Customizer takes his art beyond cars
DAYTON (AP) — In a business that’s attracting older car buffs and creating new fans with the young, Don Boeke is among the masters.
The longtime car customizer has reincarnated Porsches, Corvettes, Packards and Bentleys, repairing, painting and often pinstriping them. Today, he is getting increasing pleasure from taking his craft outside the garage.
He has customized golf clubs, attache cases and a refrigerator. He painted a Hobart Corp. food mixer candy-apple blends of tangarine-lemon for a trade show. He daubed dolphins and sea urchins on the walls of a swimming pool.
He has painted nose art on F-16s, one a skull with the word “Gravedigger.”
Boeke also has taken the car part of his customizing skills into the home.
He took the body of a Porsche and made a couch with working taillights and turn signals. He turned a Porsche engine into a coffee table. He made a lamp from a Porsche transmission, with holders for beer, newspapers and a remote control. An ignition switch turns the light on.
“It must have been instilled in me at birth because my interest in cars and bicycles has been since I was a child,” the bearded 68-year-old said.
Boeke’s body shop sits amid rusting warehouses on the city’s industrial east side. Tucked into one corner of the two-building shop is his art studio. A small loft apartment where Boeke lives has been carved out of another space.

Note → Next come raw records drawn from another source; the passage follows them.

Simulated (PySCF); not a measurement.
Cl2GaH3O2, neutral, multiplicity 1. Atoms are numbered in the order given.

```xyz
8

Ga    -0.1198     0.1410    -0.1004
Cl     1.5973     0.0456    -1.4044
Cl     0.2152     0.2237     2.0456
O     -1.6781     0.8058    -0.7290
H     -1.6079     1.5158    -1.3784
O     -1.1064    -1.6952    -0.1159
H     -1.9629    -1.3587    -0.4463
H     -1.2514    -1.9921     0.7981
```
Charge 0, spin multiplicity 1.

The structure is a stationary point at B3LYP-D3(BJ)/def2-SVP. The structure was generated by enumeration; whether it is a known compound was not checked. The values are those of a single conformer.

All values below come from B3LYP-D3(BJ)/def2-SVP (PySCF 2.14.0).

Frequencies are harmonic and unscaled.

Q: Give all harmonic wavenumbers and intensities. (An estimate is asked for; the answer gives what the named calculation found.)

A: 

Those who follow the industry say there has been increased interest in pinstriping, graphics and custom bodywork in the past few years because it has been popularized on television and the Internet and embraced by a new generation.
Bob Bond, publisher/editor of AutoArt Magazine based in Kansas City, Mo., said pinstriping — applying very thin lines of paint to accent the contours of the object — has branched out from vehicles to auto-part sculptures to toilet seats. Those objects are being displayed at art shows and auctioned off.
Darrell Mayabb, an automotive designer and illustrator, said Boeke is well known in the customizing industry and could have made an even bigger name for himself had he not rightly focused on raising his two children as a single parent and looking after his employees.
“He is about the automobile,” said Mayabb, 66, of Arvada, Colo. “And he has MS like me — Modification Sickness. He’s got to modify it.”
Born in Egypt, Ohio — hence his nickname “The Egyptian” — Boeke was in high school in Dayton when he began pinstriping cars.